A plethora of heavyweight names have left the Cork dressing room in recent years but even as Brian Cuthbert has begun to assemble a new-look side, the return of one of the old school could be the key to their season. Just like that, Donncha O’Connor found himself as the senior man at training when he committed to another season last January.
He must have found the number of absent faces and voices staggering: no Canty, no Alan O’Connor, no Pearse O’Neill or Alan Quirke or Noel O’Leary or Paudie Kissane. Last winter, you could have got fairly short odds on O’Connor joining that list. His 2014 championship was rendered all but non-existent because of recurring Achilles trouble that flared up in the league. He was sidelined as Cork’s summer was thrown into tumult after a heavy defeat by Kerry and tried to gather their coordinates in the qualifiers.
They moved through to the quarter-finals without ever shedding a sense of vulnerability where O’Connor, fittingly, came in and quickly grabbed a goal that made a game of it. The act was typical of the Ballydesmond man, who has made a career of prolific scoring achieved with such minimum fuss that it didn’t quite get the praise it merited.
Only O’Connor could come in from the bench in a league semi-final and hit 2-3 – as he did against Armagh in 2011 — and not end up with a man of the match award. “I thought so too,” he laughed at a subsequent press event when someone told him they thought he should have gotten it.
Moral symbol
But then, O’Connor was arguably the key moral symbol in Cork’s All-Ireland final win the previous September and he still finished the year without an All-Star.
He was unlucky in that what was a wide open summer produced an All Star full forward line up of Colm Cooper, Bernard Brogan and Benny Coulter. Still, when you look at the reasons why Cork beat Down that day, O’Connor’s name tops the short list.
It wasn’t a classic and it was meant to be the beginning rather than the summit of the achievements of a gilded generation of Cork footballers. Because that final was followed by Dublin’s return to the pinnacle after a 16-year gap and then the Donegal revolution, its closeness has been forgotten. Cork trailed by 0-7 to 0-2 at one stage and won the thing by a single point. In a taut second half, O’Connor emerged as the key force of will and leadership for his team, memorably urging both his team mates and the Cork crowd on after landing a point which brought them within one point during a nervy second half.

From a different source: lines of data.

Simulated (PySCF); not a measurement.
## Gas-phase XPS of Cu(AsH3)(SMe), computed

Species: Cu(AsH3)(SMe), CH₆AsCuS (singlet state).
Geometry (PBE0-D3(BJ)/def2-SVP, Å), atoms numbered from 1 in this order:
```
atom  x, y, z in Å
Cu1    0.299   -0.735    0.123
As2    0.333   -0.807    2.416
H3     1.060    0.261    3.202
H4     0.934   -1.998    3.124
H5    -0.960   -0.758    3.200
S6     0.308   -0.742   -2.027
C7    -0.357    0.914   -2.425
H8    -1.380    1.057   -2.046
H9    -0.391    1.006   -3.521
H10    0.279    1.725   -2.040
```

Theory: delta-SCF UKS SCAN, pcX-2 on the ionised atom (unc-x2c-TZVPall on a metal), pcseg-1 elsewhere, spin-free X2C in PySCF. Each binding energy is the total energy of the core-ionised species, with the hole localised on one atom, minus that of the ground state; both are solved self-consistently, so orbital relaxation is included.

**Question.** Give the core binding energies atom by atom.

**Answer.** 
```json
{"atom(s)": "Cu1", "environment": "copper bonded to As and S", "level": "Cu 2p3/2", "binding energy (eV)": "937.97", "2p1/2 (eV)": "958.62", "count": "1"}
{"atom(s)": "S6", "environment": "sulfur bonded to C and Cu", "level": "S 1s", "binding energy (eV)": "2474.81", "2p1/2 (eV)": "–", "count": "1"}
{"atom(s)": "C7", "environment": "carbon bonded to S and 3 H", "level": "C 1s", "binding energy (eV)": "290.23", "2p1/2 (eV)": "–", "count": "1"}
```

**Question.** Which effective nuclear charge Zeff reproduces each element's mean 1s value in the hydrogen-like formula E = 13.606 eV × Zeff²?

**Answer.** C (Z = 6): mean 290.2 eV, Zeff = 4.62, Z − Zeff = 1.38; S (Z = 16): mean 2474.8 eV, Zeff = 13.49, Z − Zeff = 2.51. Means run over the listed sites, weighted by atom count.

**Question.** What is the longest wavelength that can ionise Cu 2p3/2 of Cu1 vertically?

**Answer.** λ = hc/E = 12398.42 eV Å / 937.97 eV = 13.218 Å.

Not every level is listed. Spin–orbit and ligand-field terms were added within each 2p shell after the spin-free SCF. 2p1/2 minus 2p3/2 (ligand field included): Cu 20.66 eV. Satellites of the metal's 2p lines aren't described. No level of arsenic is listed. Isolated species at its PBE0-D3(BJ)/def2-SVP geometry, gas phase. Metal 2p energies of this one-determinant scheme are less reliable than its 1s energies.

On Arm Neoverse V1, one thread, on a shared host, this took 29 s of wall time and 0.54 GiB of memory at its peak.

Some scores simply weigh more than others: as well as adding to the scoreboard, they shift momentum and mindset and self-belief in a way that cannot be accurately measured. O’Connor was at the heart of Cork’s surge that day.
He landed 0-5, a significant haul in an All-Ireland final for any player, but as usual he converted those scores with the nimble economy that has become his trademark. And his contribution was praised, no question, but he was overlooked by the All Star selectors.
For good measure, he had chipped in with 1-5 (1-4 from placed balls) in a gripping semi-final win against Dublin as Cork negotiated what was to become a high-wire All-Ireland act.
Having finally netted their prize in 2010, the expectation was that Cork were primed to dominate in the years ahead. And they were always in with a shout but teams emerged unexpectedly, with this weekend’s league final opponents Donegal coming from nowhere to eclipse Cork in an enthralling All-Ireland semi-final in 2012. In the years since, the game has changed for poaching, shoot-on-the-turn forwards like O’Connor.
Sea of defenders
Space disappeared and inside forwards became lost in a sea of defenders. O’Connor was asked about the development in the winter of 2012.
“Certainly, a lot of teams – and it is not just Donegal . . . they seem to get a lot of the blame for this defensive system but a lot of teams drop an extra man back. They seem to be a bit slower in getting out of again. Other teams move back up the field faster so it looks worse than what it is. But it is hard, you have to be a lot fitter and keeping playing it around until you can break them down. You play it as you see it. Once you have the ball, they don’t have it. And don’t get frustrated if you can’t get in the first time, try the second and third time. Eventually someone will lose concentration somewhere and you will probably get in then.”
Three seasons on, not a lot has changed. There is an element of the unreal about tomorrow’s series of semi-finals: you could feel national interest deflating last Sunday. But the chances are that Cork will come up against the customary Donegal defence incorporating both man-to-man and zone attention.
O’Connor has been held in reserve on what is an accomplished Cork bench but if the game is testy and draining in the second half, it will be no surprise to see him sent in, somehow the grandee of the panel now but still coming up with the goods.